The Ballad of John and Yoko - the Beatles
This is the supreme example of the facts speaking more about the supposed fallings out within the Beatles than the volumes of speculation and opinionising in the press and subsequent biographies.
Lennon and Yoko were married on 20th March, 1969, on Gibraltar, because this was the only place they could find that would let them get married at short notice for various reasons, other countries requiring visa's or a certain length of residency and so on. The much publicised honeymoon at the Amsterdam Hilton and several other European cities later, Lennon rang McCartney early on April 14th, and said he'd just completed the song of the story of his marriage and wanted to get it recorded as soon as possible. Both other Beatles, Ringo Starr and George Harrison, were unavailable, with Starr making the feature film "The Magic Christian" with Peter Sellers, and Harrison abroad on holiday, so Paul told him to come on over to his place and they'd record it together. They worked out the details at Paul's house in St John's Wood and then popped round the corner to Abbey Road Studios later that day to record it, John and Paul playing all the instruments, John on guitars and Paul on bass, piano and drums.

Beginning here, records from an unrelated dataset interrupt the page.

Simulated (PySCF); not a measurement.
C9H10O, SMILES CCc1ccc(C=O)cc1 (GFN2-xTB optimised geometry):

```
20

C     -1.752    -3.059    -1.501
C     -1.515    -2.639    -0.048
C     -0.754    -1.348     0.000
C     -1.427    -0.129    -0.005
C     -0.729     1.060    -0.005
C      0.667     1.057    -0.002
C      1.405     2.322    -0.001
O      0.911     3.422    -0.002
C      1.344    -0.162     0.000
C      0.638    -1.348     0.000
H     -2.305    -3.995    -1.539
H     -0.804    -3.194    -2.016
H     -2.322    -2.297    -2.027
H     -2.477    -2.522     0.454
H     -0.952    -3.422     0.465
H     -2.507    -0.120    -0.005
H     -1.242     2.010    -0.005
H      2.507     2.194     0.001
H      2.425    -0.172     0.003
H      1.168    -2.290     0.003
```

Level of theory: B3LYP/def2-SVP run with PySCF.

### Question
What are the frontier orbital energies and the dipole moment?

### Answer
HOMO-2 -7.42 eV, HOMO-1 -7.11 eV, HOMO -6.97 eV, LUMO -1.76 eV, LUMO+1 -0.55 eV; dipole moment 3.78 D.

Not only did the song feature controversial lyrics, specifically in the chorus:
"Christ you know it ain't easy
you know how hard it can be
they way things are going
they're gonna crucify me"
which risked the song being banned by most radio stations, Lennon's urge for a fast release meant that it came hard on the heels of their previous single - "Get Back" was still at the UK No 1 position when the new single was issued on May 30th - which would undoubtedly affect sales. Luckily, the BBC didn't ban it and the song hit the top spot, the last Beatle single to do so.
McCartney raised no objections to all this, joining in the controversial harmonies with enthusiasm and bite. The acute listener will even observe that Lennon has fun with his Harrisonesque fills on lead guitar, and McCartney enjoys producing the brisk but chugging beat characteristic of Ringo on uptempo numbers. So much for the exaggerated notion that it was the pair's falling out that caused the split of the Beatles, or the presence of Yoko Ono (see last post). This all happened AFTER the famed "Let it Be" / "The Beatles: Get Back" filming took place.
Here, the lyrics are a litany of the external pressures on each member of the band, not least "the men from the press", which chase the couple around Europe, which cause them to elect to have the cameras come into their bedroom for their honeymoon - they knew they'd all be just outside the door anyway - and make it an anti-war protest, neatly turning the notion of "only trying to get us some peace" from their own practical day-to-day problem, to the world's.
Only 12 days after the 41st anniversary of the murder of John Lennon, we can only ponder the prophetic nature of his lyrics.